Tuesday 17 September 2019

Opposition unity lies in envisioning a post-Museveni possibilities - PART 2


POST-MUSEVENISM 

Uganda's opposition has concentrated in in-fighting for social space in protracted bickering which is counterproductive. This territoriality and the inconsequential flag-bearer fight distracts us from organizing for the bigger trophy of liberating Uganda. Under pluralist dispensation, parties ally for strategic reasons before or after elections, mostly to leverage their resources, consolidate their grip where they are present, and to focus on winning new territories. These alliances are usually strategic, principled and mutually beneficial, not antagonistic.
I theorize that our inability to envision a post-Museveni regime is at the center of this squabble.

Mr. Museveni's regime is definitely hegemonic. After 33 uninterrupted years in power, Mr. Museveni has galvanized himself within the state. Museveni is the state of Uganda. Opposition groups have under-developed capacity to imagine how to dismantle this hegemony. Scholars and theorists of politics have offered some insights into the hegemonic nature of authoritarian regimes and factors for their durability.

Tina Rosenberg, for instance, discusses the challenge of tackling and managing a post despotic regime and why most opposition fears to think beyond these regimes. Rosenberg observes that the post despotic regime offers its own challenges that need proper handling to avoid the rise of residual elements of the pas tyranny from regaining power and influence. First, post-despotic actors must grapple with the question of overcoming the legacy of the deposed dictatorship. Whether to investigate a tyranny's legacy and whether such endeavors take the shape of criminal investigations is one. There is also the option of trying those past leaders, liquidating their ill-begotten assets at home and abroad, or pursuing traditional methods such as purging the old regime with their entire power base, collapsing their economic bases or pursuing a secret intelligence agenda to bring the atrocious elements from the past to justice. According to Rosenberg, each one of these actions and the thought of it, whether by opposition groups or elements within the dictatorship needs caution.

The caution is necessary since post-dictatorship democracy tends to be weak if the dictatorship did not collapse in its entirety. That is if the pillars of the tyrannical regime or state were not smashed. Some dictators are clever enough to negotiate for a gradual transition, such that they retain some or all of their privileges like in the case of Mugabe. However, most dictators are so self-absorbed that they will wait until their organization is completely collapsed with them, like in the case of Gadhafi, Saddam, and Bashir.
  
Levitsky and Way of the University of Toronto, have studied trends and factors of durability among dictators in Eastern Europe. They surmised that authoritarian regimes often enhance elite cohesion upon which authoritarianism is entrenched. The elite are mobilized by providing institutionalized access to the spoils of power. In Uganda, Museveni has used corruption, sectarianism, and patronage to mobilize the elite. Levitsky and Way, however, cautions that while dictators spend time and resources to mobilize elite, they do not actually rely on elite cohesion which tends to be unprincipled and dissociates rather unpredictably. Dictators thus depend largely on identities, norms and organizational structures forged during sustained violence and ideologically driven conflicts to cling on to power.

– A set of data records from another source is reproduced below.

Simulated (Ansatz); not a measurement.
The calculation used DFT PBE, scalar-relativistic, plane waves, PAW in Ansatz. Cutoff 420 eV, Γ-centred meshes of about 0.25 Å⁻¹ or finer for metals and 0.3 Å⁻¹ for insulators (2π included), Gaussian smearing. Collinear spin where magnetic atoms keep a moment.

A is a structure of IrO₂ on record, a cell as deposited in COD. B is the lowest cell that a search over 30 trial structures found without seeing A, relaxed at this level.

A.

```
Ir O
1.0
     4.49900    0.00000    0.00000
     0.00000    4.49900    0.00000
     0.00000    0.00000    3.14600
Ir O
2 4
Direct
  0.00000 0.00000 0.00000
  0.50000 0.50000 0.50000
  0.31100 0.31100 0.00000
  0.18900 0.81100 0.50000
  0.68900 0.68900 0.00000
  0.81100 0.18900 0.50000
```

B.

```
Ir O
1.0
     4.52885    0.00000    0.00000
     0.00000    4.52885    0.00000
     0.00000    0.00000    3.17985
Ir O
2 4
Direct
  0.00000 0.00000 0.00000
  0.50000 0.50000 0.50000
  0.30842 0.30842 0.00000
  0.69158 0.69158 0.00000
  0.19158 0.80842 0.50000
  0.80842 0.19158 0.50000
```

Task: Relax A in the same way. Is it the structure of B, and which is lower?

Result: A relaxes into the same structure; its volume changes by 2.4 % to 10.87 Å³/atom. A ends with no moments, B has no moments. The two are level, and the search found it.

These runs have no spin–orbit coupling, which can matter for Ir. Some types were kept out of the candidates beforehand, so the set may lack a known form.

 Andras Bozoki (2013) illuminates the incongruousness in depending on democracy to challenge authoritarian regimes. Bozoki argues that economic growth is not conducive to authoritarianism and therefore tyrants subvert any meaningful economic empowerment of the people by skewing the distribution of social and economic resources; second, dictators do not guarantee the growth of democracy since authoritarian systems run behind electioneering veil. Thus, dictators use the concept of democracy as a smokescreen for building a ruthless regime antithetical to the spirit of real democracy.

But, dictators do not exist in one country like a vacuum. Dictators have friends and where they have none, they create some. Political scientists, Kevin Koehler and Alexander Schmots writing in the Washington Observer opines that dictators associate and develop linkages with one another. The durability of a dictator thus depends on the density of these linkages to facilitate transnational diffusion and cooperation.

In sum, the Ugandan opposition has to rethink the meaning of pluralism as a place beyond Museveni's dictatorship. Pluralism encourages diversity and does not forge the unification of ideas for the sake of unity. Our old political parties seem to exude the internalization of Mr. Museveni's repressive approaches to subvert the proliferation of plurality. These individuals are too pre-occupied with thinking within the existence of repression. When generation elections are called, the opposition will have generated sufficient apathy against their own interests, eroded the credibility of each other and shaken the faith in a post-Museveni reality. To overcome the infantile pettiness, the opposition is guided to embrace and respect plurality, focus attention away from each other by target regime's support pillars at local and central government. Thinking of a post-Museveni era, a possibility of probability may unite us.